The number of edges in Kn is $\frac{n(n-1)}{2}$ so it's clear that either (a) $n$ is a multiple of three or (b) $n-1$ is a multiple of three.
The proof doesn't have to be extremely rigorous, I just want to get the idea OR know how to build the three isomorphic graphs.
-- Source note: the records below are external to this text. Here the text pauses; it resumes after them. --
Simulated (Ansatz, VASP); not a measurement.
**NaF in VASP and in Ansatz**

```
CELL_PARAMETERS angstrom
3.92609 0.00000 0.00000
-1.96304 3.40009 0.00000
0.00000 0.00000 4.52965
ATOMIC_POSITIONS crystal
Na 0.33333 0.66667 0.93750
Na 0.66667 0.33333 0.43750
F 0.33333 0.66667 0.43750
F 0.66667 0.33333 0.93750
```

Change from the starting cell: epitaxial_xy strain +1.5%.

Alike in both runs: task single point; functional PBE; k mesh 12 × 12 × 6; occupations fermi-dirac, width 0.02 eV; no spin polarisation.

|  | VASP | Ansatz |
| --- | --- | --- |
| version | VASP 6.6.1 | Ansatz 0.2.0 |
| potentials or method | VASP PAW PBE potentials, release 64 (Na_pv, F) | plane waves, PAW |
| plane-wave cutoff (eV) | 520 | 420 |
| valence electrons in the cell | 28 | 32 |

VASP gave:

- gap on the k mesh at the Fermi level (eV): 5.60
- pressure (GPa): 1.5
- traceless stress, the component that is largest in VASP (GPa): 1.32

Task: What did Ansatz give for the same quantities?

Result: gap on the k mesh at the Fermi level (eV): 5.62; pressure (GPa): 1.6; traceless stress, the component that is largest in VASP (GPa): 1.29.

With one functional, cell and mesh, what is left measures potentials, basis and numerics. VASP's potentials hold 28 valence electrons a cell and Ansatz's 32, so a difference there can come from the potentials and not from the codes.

For the case $n=3m$, you can partition the vertex set $V$ into $3$ blocks: $V_1, V_2, V_3$, such that $|V_i|=m$ for all $i$. For each $V_i$, you can then look at $E|V_i$, that is, the set of edges whose endpoints are both in $V_i$- this is just a copy of $K_m$. However, there are still some edges left, namely the edges with endpoints in different blocks: for example, the set of edges with one endpoints in $V_1$, and the other in $V_2$. We can call this set of edges $E_{v_1, V_2}$, and all of the remaining edges are partitioned among three such blocks, which we call $E_{V_1, V_2}, E_{V_1, V_3}, E_{V_2, V_3}$. Each such block is isomorphic to the bipartite graph $K_{m,m}$. Since we originally looked at three disjoint blocks of edges, each isomorphic to $K_m$, ($E|V_1, E|V_2, E|V_3$), and the remaining edges were partitioned among three blocks, each isomorphic to $K_{m,m}$, ($E_{V_1, V_2}, E_{V_1, V_3}, E_{V_2, V_3}$), we can then pair each block of the first kind with a block of the second kind, say $E|V_1$ goes with $E_{V_2, V_3}$, take their union, and get three disjoint blocks of edges that are pairwise isomorphic.
For the case $n=3m+1$, you can do the same thing, but with an extra vertex. Can you see how to extend the previous construction with this extra vertex?